Had other theaters of the early Civil War not been in the limelight, the tension at Pensacola might have been keener.  The Confederates held the Pensacola Navy Yard and Forts Barrancas and McRee guarding the harbor, but a Union garrison had secured Fort Pickens on the Santa Rosa barrier island at the outbreak of fighting.  Pickens was the strongest position in the Pensacola area.  Her guns could reach all of the other installations, and from atop Pickens’ walls Union soldiers and sailors regularly monitored the goings-on across the bay.  In fact, when a large floating drydock was moved into the bay, Pickens’ guns bombarded and sank it, lest it be used as an artillery platform.
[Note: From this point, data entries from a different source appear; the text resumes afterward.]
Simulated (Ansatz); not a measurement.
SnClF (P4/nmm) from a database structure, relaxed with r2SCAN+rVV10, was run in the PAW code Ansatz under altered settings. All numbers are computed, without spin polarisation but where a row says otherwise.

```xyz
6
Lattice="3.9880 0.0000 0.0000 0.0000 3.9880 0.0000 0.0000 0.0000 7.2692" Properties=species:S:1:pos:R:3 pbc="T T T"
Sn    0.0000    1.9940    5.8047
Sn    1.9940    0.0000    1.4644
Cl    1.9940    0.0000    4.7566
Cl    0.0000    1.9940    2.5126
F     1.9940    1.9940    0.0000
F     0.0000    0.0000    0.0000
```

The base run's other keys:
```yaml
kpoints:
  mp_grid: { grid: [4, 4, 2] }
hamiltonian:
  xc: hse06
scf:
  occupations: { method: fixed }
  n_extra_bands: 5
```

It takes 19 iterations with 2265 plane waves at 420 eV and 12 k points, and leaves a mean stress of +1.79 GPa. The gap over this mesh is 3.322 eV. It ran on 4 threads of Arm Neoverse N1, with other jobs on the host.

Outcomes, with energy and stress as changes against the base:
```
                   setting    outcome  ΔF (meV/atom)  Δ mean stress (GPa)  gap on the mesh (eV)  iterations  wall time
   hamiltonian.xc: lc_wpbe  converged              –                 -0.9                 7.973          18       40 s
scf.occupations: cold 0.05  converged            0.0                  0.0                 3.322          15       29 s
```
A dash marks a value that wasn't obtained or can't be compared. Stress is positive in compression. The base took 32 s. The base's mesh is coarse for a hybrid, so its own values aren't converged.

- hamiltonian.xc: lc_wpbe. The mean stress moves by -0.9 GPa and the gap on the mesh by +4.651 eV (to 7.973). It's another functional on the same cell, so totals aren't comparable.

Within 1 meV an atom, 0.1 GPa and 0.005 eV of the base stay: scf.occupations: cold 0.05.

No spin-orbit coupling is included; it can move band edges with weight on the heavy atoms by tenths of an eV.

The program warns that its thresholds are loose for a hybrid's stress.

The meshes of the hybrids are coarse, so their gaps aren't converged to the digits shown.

In September 1861. the Federals observed more activity at the Navy Yard.  The schooner William H. Judah had been moved to the yard and was apparently being fitted out and armed for privateering.  CAPT William Mervine, responsible for the Union blockade of that portion of the Florida coast, decided on a daring raid that would prevent Judah from ever getting underway.  He landed 100 sailors and Marines from USS COLORADO at Fort Pickens, who on this moonless night shoved off to cross the bay.  LT John H. Russell led the four longboats, detaching one to the dock to quiet the guard and spike a 10-inch Columbiad mounted there.  The other three boats slid up to Judah completely unnoticed.  The men swarmed across and quickly overpowered the only two rebels aboard the schooner.  Meanwhile, the men of the single boat ably dispatched the guard on the dock and disabled the gun with an iron spike driven down the firing hole.  In a short 15 minutes Judah was ablaze and the attackers were pulling away.  But the activity roused other Confederates who reached the dock in time to open fire on the departing Federals.  Three Union sailors slumped over in their boats, 13 were wounded.  Judah drifted into the bay where she burned and sank.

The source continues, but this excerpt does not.